Ontario PC Government Investing $1.3 Billion to Protect Jobs and Grow Ontario’s Manufacturing Sector

As part of our plan to protect Ontario and grow our economy, the Ontario PC government is enhancing and expanding the Ontario Made Manufacturing Investment Tax Credit. This will deliver an additional $1.3 billion over the next three years to help manufacturers lower costs, invest in new buildings, machinery and equipment, and create more good-paying jobs right here at home.

Ontario’s world-class manufacturing workers are already facing the consequences of growing global uncertainty and U.S. tariffs under President Trump. The Ontario PC government is stepping up with a bold, made-in-Ontario plan that will protect jobs, attract new investment, and open up new opportunities across the province.

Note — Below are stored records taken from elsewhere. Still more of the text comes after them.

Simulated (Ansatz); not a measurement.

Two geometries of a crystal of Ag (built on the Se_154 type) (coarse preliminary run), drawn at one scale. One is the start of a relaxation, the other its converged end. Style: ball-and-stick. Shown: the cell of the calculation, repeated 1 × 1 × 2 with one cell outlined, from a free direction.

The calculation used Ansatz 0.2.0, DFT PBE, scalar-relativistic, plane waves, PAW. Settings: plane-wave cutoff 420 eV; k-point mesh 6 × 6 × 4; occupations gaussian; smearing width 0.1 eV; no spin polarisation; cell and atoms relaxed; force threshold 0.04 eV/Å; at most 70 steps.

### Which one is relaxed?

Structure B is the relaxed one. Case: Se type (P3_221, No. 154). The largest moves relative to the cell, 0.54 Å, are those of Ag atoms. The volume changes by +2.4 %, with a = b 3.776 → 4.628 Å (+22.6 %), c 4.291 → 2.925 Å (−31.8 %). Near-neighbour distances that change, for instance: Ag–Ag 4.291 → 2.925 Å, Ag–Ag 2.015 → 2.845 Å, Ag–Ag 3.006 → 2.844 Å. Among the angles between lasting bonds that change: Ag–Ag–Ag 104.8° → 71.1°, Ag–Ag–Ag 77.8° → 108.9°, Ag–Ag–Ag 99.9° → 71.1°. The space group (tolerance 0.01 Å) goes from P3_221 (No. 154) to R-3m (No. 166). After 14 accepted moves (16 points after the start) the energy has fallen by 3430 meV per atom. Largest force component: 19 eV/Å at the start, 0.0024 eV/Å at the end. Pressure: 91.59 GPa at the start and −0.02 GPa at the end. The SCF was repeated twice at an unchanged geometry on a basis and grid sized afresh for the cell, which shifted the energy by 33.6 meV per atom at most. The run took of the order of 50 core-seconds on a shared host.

As part of the upcoming 2025 Budget, this proposed change will increase the Ontario Made Manufacturing Investment Tax Credit from 10% to 15% for Canadian-controlled private corporations. The credit will also be expanded to include non-Canadian-controlled private corporations that choose to invest and create jobs in Ontario. With these changes, qualifying businesses could receive up to $3 million annually to reinvest in equipment, facilities, and workers.

First introduced in the 2023 Budget, the Ontario Made Manufacturing Investment Tax Credit is part of our government’s ongoing commitment to improve Ontario’s competitiveness by lowering costs, driving innovation, and making it easier for businesses to grow and thrive.